- - Tuesday, March 7, 2023

In the span of four months, I witnessed constant student fights, girls skipping class to hang out in the restroom to make TikTok videos, boys watching pornography on school-issued Chromebooks, classroom doors being slammed out of anger, regular overt defiance toward staff and administration, and a student sexually assaulted and later attacked for “snitching.”

The day I had an 11-year-old screaming in my face, scissors thrown at my head, and no remedy for regaining order was the day I recognized I could not continue to teach in the present state.

The current K-12 school discipline model is failing students and teachers. It allows a physically and emotionally unsafe environment that has left students, teachers and administrators seriously injured. The lack of school discipline has also negatively affected the learning process and is leaving students with a heightened state of anxiety and uncertainty.
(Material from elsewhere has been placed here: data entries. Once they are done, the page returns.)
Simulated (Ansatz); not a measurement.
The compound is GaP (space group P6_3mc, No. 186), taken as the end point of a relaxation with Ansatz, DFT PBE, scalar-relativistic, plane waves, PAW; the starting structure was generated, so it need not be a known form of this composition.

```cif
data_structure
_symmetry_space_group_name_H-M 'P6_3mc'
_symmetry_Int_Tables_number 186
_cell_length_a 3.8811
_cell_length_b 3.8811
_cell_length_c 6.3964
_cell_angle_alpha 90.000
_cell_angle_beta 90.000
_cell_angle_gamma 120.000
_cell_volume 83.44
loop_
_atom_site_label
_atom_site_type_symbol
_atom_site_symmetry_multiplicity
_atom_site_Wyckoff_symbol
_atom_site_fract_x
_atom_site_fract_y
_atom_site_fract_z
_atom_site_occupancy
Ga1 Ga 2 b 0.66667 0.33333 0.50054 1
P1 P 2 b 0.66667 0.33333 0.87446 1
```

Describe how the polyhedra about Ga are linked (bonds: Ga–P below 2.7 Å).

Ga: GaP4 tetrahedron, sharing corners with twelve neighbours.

These issues are causing educators to leave the teaching profession. The solution is a willingness of teachers and administrators to be honest about the problem and hold students accountable for their actions.

With the meteoric rise in school violence becoming more public and a drastic fall in academic performance, we should demand that schools return to the implementation of time-tested and proven forms of behavioral and classroom management. The goal of a successful disciplinary structure should be to identify what is the least punitive consequence necessary to stop unwanted and disruptive behaviors in the classroom. 

While roughly 5% to 10% of the student population typically accounts for the bulk of the discipline problems, schools should not allow such a small group’s inability to behave to become the problem of the remaining 90%.

Violent and unsafe students must be removed from the classroom. The current trend in discipline is to keep students in the learning environment even after they have repeatedly demonstrated that they are a threat to others.

For example, I recently taught a middle schooler who threw a classmate into a glass window, threatened to stab a girl in the eye, later stabbed a teacher with a blunt object, threatened other students with violence, and caused constant classroom disruptions. Finally, the student was suspended for threatening to kill a classmate.

Students who threaten the safety of those around them must be removed from the classroom until that student proves to no longer be a physical threat or harmful to the learning process.

Students deserve a safe and distraction-free learning environment, and they need one to be successful learners.

Misbehavior and student reactions during the learning phase have a profound effect on the retention of the information being taught. A Missouri study found that disruption during the recall of learned material resulted in a loss of 9% to 26% of the information. In addition, disturbances in the initial learning phase resulted in a learning loss of 46% to 59%.

That means that the more student behaviors are left to persist without correction or removal, the greater the learning loss for all students in the class. The resulting learning loss also increases student anxiety and mental health issues.

One of the ways schools can affect student mental health is the expectation of consistent discipline that stops disruptive and destructive behaviors. Anxiety and uncertainty have a negative impact on the learning process and on a student’s well-being. When students are in constant fight-or-flight response for fear of being bullied, harassed or assaulted, the focus on learning is pushed down the priority list.

Research has found that being in a constant state of stress increases the release of cortisol into the bloodstream. This results in chronic stress, which causes the brain to go blank, impairs cognitive performance and long-term memory, and leads to myriad health issues. This high-stress environment is not only affecting the learning process but is also having a lasting impact on the teachers.

If the K-12 education system wants to attract and keep highly effective and competent teachers, there needs to be a committed shift toward discipline policies and teacher training that works. Discipline issues are becoming the core reason teachers are leaving the profession.

That’s why I left teaching after 12 years. Spending the bulk of my attention and energy on behavior issues made it challenging to assist students in developing their reading and writing skills.

The current discipline model in K-12 schools is having a negative impact on our students’ academics and personal safety. It is time we demand a return to a behavioral system that holds students to account for their disruptive and unsafe actions. This will lead to improved outcomes for all students and the whole education environment.

• Rhyen Staley is a researcher for Parents Defending Education. He holds a master’s degree in elementary education and has over a decade of classroom experience in both public and private schools.